A poetic device in which human traits are attributed to something abstract or non-living.
- the veils of the morning
Here morning is personified as a woman whose face is covered by a veil. The fog, mist or dew drops in the morning atmosphere form the ‘veil’.
Anaphora is the repetition of an identical word or a group of words in successive verses. Poets often repeat single words or phrases, lines, and sometimes, even whole stanzas at intervals to create a musical effect; to emphasize a point; to draw the readers’ attention or to lend unity to a piece.

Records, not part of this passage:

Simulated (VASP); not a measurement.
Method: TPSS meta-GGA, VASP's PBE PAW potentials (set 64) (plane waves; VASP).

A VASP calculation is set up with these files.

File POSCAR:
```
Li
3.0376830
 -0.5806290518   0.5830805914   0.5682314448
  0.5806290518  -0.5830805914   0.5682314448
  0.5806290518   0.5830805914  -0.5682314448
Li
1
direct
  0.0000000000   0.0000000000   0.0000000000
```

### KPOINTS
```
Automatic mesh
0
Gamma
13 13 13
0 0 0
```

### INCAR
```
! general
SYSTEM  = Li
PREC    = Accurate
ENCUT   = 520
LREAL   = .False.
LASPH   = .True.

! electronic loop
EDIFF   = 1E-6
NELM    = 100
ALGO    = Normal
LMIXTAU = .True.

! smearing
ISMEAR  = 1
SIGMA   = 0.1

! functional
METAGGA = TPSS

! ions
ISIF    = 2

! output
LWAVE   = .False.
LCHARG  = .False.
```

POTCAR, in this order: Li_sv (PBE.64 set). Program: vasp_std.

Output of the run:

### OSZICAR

- And I shall have some peace there, for peace comes dropping slow
Dropping from the veils of the morning…
Here the words ‘peace’ and ‘dropping’ are repeated. ‘Peace’ emphasizes the calmness and ‘dropping’ stresses the easy pace of things in nature which is in contrast to the rush and humdrum of city life.
- I will arise and go now
The expression has been used twice in the poem, once in the first stanza and then again in the last stanza. The repetition, apart from giving a smooth flow to the poem, brings out the poet’s decisiveness. He is clear in his mind that he would definitely get up and leave for Innisfree.
The poem consists of 12 lines, separated into 3 quatrains, and an abab cdcd efef rhyme scheme. Another way to arrange the rhyme can be abab for each stanza.